I'm not saying there's less going on than that very real and warranted dislike. Many excellent metas have been written about why Snape doesn't like being called a coward, and that does make sense; he has just performed a feat of moral courage, after all, and it has to hurt to have that attributed to cowardice. He has also just been provoked by Harry's trauma-triggering attempt to use Levicorpus — but, interestingly, that isn't what tips him over the edge into uppercase instability. Nor is it, I argue, the term "coward." McGonagall and Harry both call Snape a coward in their canonical last words to Snape, but Snape doesn't react this way to McGonagall. Nor did Snape absolutely lose it the first time Harry called him a coward in this scene. While there is a cumulative effect from the repeated insult, the extremeness of Snape's reaction gives one pause. The most obvious conclusion is that something else is going on. In this case, I argue, that "something" is Snape grieving.
Snape is not usually permitted to openly grieve, and this scene is no exception. He is a double agent; he cannot let it show that he misses "those whom he could not save." Therefore, we have to read between the lines, avoiding Snape's careful misdirection of his feelings into allowable ground (upset over an insult) and away from dangerous territory (grief over people he isn't supposed to care about).

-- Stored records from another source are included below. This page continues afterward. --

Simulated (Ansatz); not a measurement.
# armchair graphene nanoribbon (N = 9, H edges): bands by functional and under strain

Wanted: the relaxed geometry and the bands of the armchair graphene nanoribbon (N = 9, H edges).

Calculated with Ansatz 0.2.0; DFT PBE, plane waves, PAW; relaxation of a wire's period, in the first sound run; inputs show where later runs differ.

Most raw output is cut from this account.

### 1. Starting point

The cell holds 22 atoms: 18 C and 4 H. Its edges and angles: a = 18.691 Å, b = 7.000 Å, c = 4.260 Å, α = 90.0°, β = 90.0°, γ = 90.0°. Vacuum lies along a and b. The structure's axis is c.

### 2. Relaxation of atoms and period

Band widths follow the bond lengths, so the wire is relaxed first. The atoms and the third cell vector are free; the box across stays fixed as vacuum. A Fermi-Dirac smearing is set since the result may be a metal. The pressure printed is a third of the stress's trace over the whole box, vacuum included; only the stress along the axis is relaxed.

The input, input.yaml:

The dialogue is also party to some misdirection. If you read only the dialogue in this scene and the preceding pages, you might assume that the "him" that Harry is talking about is Harry's father. This makes no sense, as Snape didn't kill James. The narration, on the other hand, explicitly sets up Harry in this scene to look exactly like Dumbledore before he died, making it clearer that both Harry and Snape are thinking of Dumbledore now, not James, despite Snape's attempts to keep the conversation on the (ironically) safer ground of James Potter. (Snape was the first one to bring up James in this interaction, and I think that's intentional.)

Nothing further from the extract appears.